Looking For Ugly

By Karen Weyant

The squonk is the ugliest animal in Pennsylvania’s hemlock forests.
Described as a round ball of sagging skin and drooping warts, this creature is fully aware of its own ugliness and spends its time hiding and weeping in the deepest woods. Stories say this animal will cry so hard that it will melt and disappear in its own tears.  In fact, it is rarely seen, only heard, by those who look to capture this rare creature.

I first learned about the squonk when I read the 1957 collection, The Book of Imaginary Beings by Jorge Luis Borges. Buried in the stories of mythical beings from the around the world was a creature who was supposed to have lived in my own backyard of rural Pennsylvania. Besides briefly describing the strange animal, Borges also tells about a hunter who captures a squonk by imitating its cry. Lugging the sobbing critter home, the hunter is shocked to find only his wet, burlap bag: the tiny beast had dissolved in its own tears.

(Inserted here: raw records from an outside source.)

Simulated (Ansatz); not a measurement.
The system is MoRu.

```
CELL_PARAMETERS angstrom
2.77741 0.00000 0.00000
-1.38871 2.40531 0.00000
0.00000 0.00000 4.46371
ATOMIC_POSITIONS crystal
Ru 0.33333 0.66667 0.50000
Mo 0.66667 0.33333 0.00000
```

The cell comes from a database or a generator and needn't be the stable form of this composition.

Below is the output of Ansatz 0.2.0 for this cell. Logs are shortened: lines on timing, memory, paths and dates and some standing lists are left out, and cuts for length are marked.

Borges gives credit to his original source, 1910’s Fearsome Creatures of The Lumberwoods: With a Few Desert and Mountain Beasts by William T. Cox and illustrator Coert DuBois. Cox and DuBois not only tell the tale of the squonk, but also rehash legends of the hugag, the hodag, and the whirling whimpus. The collection is fully illustrated by DuBois, who offers a sketch of the squonk. His rendition looks a little like a saggy Tasmanian Devil of Looney Tunes fame. Still, while the depicted creature is awkward looking, I’m not sure I could call it ugly.

 The squonk gets a new story in an updated book, written by Hal Johnson and illustrated by Tom Mead. In this version, the squonk looks a bit more disturbing.  The creature is hunched into a ball, with seeping warts and eyes. Yet, when I take a closer look I’m still not sure if the squonk deserves to be called ugly.  The animal only looks miserable.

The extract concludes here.